Thursday, 17 December 2020

Indie Advent: Charlotte Eyre on Booka Bookshop, Oswestry

Thrilled to have the wonderful Charlotte Eyre talking about a bookshop really close to my heart today. Oswestry's Booka Bookshop is the closest indie bookshop to my parents' house. They visit it significantly more than I do and always tell me how fabulous events they host are; I've always been incredibly impressed by the selection in the shop whenever I have managed to get there.


When I was teenager I thought Oswestry was a boring town. There was a Tammy Girl and a Woolworths, a small-ish park and a nice café-cum-gift shop, but that was about it. There certainly wasn’t enough to do when looking after French exchange students, as I once had to do, and Oswestry’s attractions paled in comparison with Shrewsbury, which was only half an hour down the road. 

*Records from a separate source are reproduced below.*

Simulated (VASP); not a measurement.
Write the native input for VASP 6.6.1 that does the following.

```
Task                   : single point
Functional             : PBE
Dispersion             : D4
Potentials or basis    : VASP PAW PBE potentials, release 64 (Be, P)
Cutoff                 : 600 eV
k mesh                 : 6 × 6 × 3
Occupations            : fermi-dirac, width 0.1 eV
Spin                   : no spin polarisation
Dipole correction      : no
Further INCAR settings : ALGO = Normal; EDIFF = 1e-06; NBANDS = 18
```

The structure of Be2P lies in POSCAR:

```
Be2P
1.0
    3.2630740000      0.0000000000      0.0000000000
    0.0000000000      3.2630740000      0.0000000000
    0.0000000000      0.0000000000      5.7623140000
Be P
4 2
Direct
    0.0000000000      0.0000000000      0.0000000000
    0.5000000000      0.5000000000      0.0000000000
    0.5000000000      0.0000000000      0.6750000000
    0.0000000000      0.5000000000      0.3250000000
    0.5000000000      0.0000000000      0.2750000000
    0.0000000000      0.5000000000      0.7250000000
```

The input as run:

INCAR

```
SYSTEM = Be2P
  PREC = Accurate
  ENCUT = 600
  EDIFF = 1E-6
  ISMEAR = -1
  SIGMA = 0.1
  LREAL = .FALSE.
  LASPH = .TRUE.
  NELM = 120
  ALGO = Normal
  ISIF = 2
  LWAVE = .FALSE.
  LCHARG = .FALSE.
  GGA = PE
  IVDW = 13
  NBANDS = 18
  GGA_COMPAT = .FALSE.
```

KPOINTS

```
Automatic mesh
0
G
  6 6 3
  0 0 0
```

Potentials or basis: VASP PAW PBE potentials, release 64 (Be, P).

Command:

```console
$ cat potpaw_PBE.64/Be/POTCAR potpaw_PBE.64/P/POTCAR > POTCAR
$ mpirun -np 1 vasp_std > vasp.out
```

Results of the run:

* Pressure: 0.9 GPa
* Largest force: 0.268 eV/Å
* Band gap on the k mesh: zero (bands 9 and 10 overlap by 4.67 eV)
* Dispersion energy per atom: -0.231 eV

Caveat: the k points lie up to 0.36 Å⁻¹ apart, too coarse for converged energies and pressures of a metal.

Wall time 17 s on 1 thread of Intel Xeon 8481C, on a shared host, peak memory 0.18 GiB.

So I was pleased learn that many years later (in 2010, I think) Oswestry was getting its own, independent bookshop. It soon became a place my family and friends all raved about endlessly. The coffee! The books! The Christmas shopping events! You must come Charlotte, they said, let’s make a trip and go. So even though I have never lived anywhere near Booka (I now live in Croydon) Carrie and Tim’s bookshop has quickly become my favourite indie. I’ve gone for coffee and cake, joined a mum and baby reading group, seen Sathnam Sanghera and Damian Barr speak about their books, and bought endless presents for other people. Carrie and Tim’s inventiveness is astounding – from book clubs and events to this year’s At Home With Four Indies, they do so much more than sell books.

 

What have I bought from them? Everything and anything, really. Children’s books for my kids. Novels for my parents. Books about current affairs for my sister. And they have bought things from Booka for me: as I type this I can see a gloriously illustrated version of The Divine Comedy my mum bought me after I spotted it on the shelves. I’m also fond of some jokey mugs that mix classic novel titles with the names of local villages. You have to be from Shropshire to appreciate it, I think.

 

Oswestry isn’t boring. It probably wasn’t that boring in the late 90s (I was a teenager after all) but Booka has certainly added to its charm. Carrie and Tim demonstrate what independent bookshops do best and that is create a community around books in their town. I used to worry that Waterstones would open a branch in Oswestry and kill Booka’s trade but now I think that even if they did it wouldn’t matter. Booka is so beloved by the community it will keep going for a long time.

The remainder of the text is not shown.